The Idea of Multiple Mental Models in Poor Charlie’s Almanack

Warren Buffet’s business partner, Charlie Munger writes Poor Charlie’s Almanack in the style of Benjamin Franklin’s Poor Richard’s Almanack. While the book has a fair amount of fluff I think it is worth working your way through it in order to find the insights on life and investing that Munger shares with great wit. The reviews on amazon can do better justice to the book than I.

Munger focuses on the importance of multiple mental models that can be gathered across academic subjects. These mental models form a latticework that provides the holder with new ways to analyze problems and look at the world. Learn more here. One of my goals of my broad liberal arts education is to develop a deep understanding of these important mental models. The sum of which Munger calls “elementary worldly wisdom.” Munger argues, “80 or 90 important models will carry about 90% of the freight in making you a worldly-wise person.” Focusing on one narrow model too much can cause what Munger calls the Man with a Hammer Syndrome: to the man with a hammer, everything looks like a nail. Adding more mental models increase the number of tools one has so the world can be viewed more accurately.

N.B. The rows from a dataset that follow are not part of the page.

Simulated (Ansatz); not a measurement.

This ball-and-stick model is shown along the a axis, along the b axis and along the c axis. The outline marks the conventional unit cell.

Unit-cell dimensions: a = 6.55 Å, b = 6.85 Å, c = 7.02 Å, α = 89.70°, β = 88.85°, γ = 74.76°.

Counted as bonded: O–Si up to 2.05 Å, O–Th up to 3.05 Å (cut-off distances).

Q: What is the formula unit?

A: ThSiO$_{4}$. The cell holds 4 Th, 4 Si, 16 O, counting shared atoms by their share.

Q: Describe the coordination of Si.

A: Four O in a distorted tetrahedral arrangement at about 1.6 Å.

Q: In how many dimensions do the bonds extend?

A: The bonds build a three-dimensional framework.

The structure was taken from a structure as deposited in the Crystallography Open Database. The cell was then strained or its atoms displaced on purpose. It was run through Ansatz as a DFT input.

After hearing that I was eager to learn what these models were. Munger does briefly review some of them. The first ideas he shares are from math: things like compound interest and decision trees. From physics there are the ideas of breakpoints and critical mass. Psychology has many models ranging from classical and operant conditioning to the principles of influence. As I go through my education, I will place an emphasis on the mental models that I can learn and apply.

Mental models may appear rather academic in nature but they have importance beyond the academic world and can be useful when analyzing the world and investing decisions. Munger with his signature humor captures the importance of learning a multitude of mental models by saying otherwise “you go through a long life like a onelegged man in an asskicking contest.”